Troubleshooting
Verify that Ironic and Baremetal Operator are healthy
There is no point continuing before you have verified that the controllers are
healthy. A “standard” deployment will have Ironic and Baremetal Operator running
in the baremetal-operator-system
namespace. Check that the containers are
running, not restarting or crashing:
kubectl -n baremetal-operator-system get pods
Note: If you deploy Ironic outside of Kubernetes you will need to check on it in a different way.
Healthy example output:
NAME READY STATUS RESTARTS AGE
baremetal-operator-controller-manager-85b896f688-j27g5 1/1 Running 0 5m13s
ironic-6bcdcb99f8-6ldlz 3/3 Running 1 (2m2s ago) 5m15s
(There has been one restart, but it is not constantly restarting.)
Unhealthy example output:
NAME READY STATUS RESTARTS AGE
baremetal-operator-controller-manager-85b896f688-j27g5 1/1 Running 0 3m35s
ironic-6bcdcb99f8-6ldlz 1/3 Running 1 (24s ago) 3m37s
Waiting for IP
Make sure to check the logs also since Ironic may be stuck on “waiting for IP”. For example:
kubectl -n baremetal-operator-system logs ironic-6bcdcb99f8-6ldlz -c ironic
If Ironic is waiting for IP, you need to check the network configuration. Some things to look out for:
- What IP or interface is Ironic configured to use?

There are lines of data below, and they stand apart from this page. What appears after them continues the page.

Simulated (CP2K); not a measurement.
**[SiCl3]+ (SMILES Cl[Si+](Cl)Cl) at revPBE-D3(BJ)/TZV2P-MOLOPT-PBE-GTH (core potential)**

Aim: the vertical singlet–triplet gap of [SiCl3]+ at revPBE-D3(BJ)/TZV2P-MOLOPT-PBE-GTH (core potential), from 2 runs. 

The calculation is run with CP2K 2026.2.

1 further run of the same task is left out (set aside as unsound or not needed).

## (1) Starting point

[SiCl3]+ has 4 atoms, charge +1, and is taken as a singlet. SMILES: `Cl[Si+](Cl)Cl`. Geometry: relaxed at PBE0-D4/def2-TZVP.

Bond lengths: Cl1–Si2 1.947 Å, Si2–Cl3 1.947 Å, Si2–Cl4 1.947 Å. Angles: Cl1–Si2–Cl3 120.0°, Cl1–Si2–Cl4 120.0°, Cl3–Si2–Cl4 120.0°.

- Is Ironic using the host network?
- Is Ironic running on the expected (set of) Node(s)?
- Does the Node have the expected IP assigned?
- Are you using keepalived or similar to manage the IP, and is it working properly?
Host is stuck in cleaning, how do I delete it?
First and foremost, avoid using forced deletion, otherwise you’ll have a conflict. If you don’t care about disks being cleaned, you can edit the BareMetalHost resource and disable cleaning:
spec:
automatedCleaningMode: disabled
Alternatively, you can wait for 3 cleaning retries to finish. After that, the host will be deleted. If you do care about cleaning, you need to figure out why it does not finish.
MAC address conflict on registration
If you force deletion of a host after registration, Baremetal Operator will not be able to delete the corresponding record from Ironic. If you try to enroll the same host again, you will see the following error:
Normal RegistrationError 4m36s metal3-baremetal-controller MAC address 11:22:33:44:55:66 conflicts with existing node namespace~name
Currently, the only way to get rid of this error is to re-create the Ironic’s internal database. If your deployment uses SQLite (the default), it is enough to restart the pod with Ironic. If you use MariaDB, you need to restart its pod, clearing any persistent volumes.